There's a new camera at the Arizona weigh station on I-40, 20 miles into Arizona, this one in the median and looking more straight at you, not from the side like the others. This makes, by my count, three cameras at that location, at least some of which are surely hooked up to the NSA's massive PRISM domestic spying program, as I discovered cameras at all New Mexico's weigh stations are when I was writing a blog post about license plate reading cameras.
Diesel fuel, like gasoline prices, is still in decline, even, now, at the big chains which were keeping their prices up there. I usually fuel up at one of the Laguna truck stops. These pictures are from Sept 11 and Nov 7. I'm saving $20 or so a night over what fuel cost last winter, which is nice, but I can actually save $25 or $30 per night by driving with fuel economy in mind. The key is to keep the turbocharger from kicking in and not let the cruise control pull you up an incline. The cruise control boosts the turbo pressure even more than the pedal does, and boosts it more quickly which not only uses more fuel but is hard on the turbo. I also pay attention to the local wind speed and direction. My cell phone is nice for that.
Do you remember during the oil embargo, when fuel economy entered the national psyche, they would sometimes publish graphs showing an energy use curve. Energy use goes up faster than your road speed does and it's because of wind resistance. So a three mile per hour tail wind is the essentially same as driving three miles per hour slower, or, with the wind behind you you can ease the speed up and not use any more fuel.

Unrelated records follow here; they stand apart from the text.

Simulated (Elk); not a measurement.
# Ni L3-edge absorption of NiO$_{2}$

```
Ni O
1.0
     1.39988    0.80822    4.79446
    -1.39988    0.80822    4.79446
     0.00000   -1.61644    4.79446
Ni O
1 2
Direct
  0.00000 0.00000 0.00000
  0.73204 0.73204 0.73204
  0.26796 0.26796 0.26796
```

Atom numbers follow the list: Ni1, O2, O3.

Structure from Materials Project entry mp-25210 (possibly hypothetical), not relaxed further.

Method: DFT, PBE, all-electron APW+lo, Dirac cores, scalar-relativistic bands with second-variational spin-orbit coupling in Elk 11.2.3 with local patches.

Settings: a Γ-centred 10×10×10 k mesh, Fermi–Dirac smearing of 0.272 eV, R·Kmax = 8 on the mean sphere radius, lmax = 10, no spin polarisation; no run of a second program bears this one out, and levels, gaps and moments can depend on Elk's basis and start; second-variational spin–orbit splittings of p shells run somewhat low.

Winds, of course, fluctuate with weather patterns. Sometimes you head west from Albuquerque into a 20 or 30 mile per hour wind. But it also fluctuates with things like time of day and geography. It seemed that during the summer I'd always leave Albuquerque in the evening heading into a good westerly breeze, which would die down after midnight, or when it was time to head back from Holbrook. Then it would often reverse itself so I had to drive back into the wind, too. I attributed that kind of wind to the heating of the earth as the sun moved from west to east. The wind lagged behind the sun, but the wind was caused by air rising as the sun went along, and then reversing that as the earth cooled. I don't know if that's right, but a "sea breeze" does work on that principal, reversing itself as day becomes night.
There are a places along my route where rows of hills, or rock cliffs, narrow into canyons, and the highway always heads for that gap. The wind picks up there because it's a narrower space. And when you crest certain rises you're met with a stiffer breeze. I think the air may also be compacted as it flows up and over the hill and has to move faster for awhile.
Since the weather has cooled off, though, the wind direction has almost been the opposite, so I find myself driving with the wind more often now. It's not only cheaper that way but quieter, and smoother and easier on the nerves. The truck and the air inside the cab don't vibrate as much when you're going along with even a slight breeze.
When it comes to weather, Albuquerque is usually on its own wavelength. Every other place else on my nightly route often has similar wind speed and direction but Albuquerque is often just the opposite of that. The balloonists who come here for the town's unique wind patterns could probably tell you why.
Also, my cell phone has two different weather readouts for Albuquerque. I get one set of conditions on the screen I set up for Albuquerque. Another set of conditions shows up on the screen that tracks the weather by your location. They must be hooked into different weather stations here in town. One is probably at the airport, and the other may be what the NSA is picking up from Jim Baca's iPhone, probably the weather at the golf course.
I criticize other drivers all the time but I'm not always Mr Nice Guy out there. I've posted before about some examples of new driving behavior in the truck driving world. Such things eventually become part of the culture of truck driving.Certain practices and conventions get spread throughout the whole country, certain trucker etiquette. But more and more now, trucks that come up behind you that are going faster than you arre, will get out in the left lane and then stay out there and not pass, or they slow way down so as to pass you very gradually.
I'm not sure what this is. It could be several things. Some truckers, like some car drivers, are afraid to pass a truck, and there is sometimes good reason to be afraid. You need to watch a truck as you pass it, but it was always common courtesy not to act like you were watching. Ifthey start to drift over there are several things you can do to avoid a collision.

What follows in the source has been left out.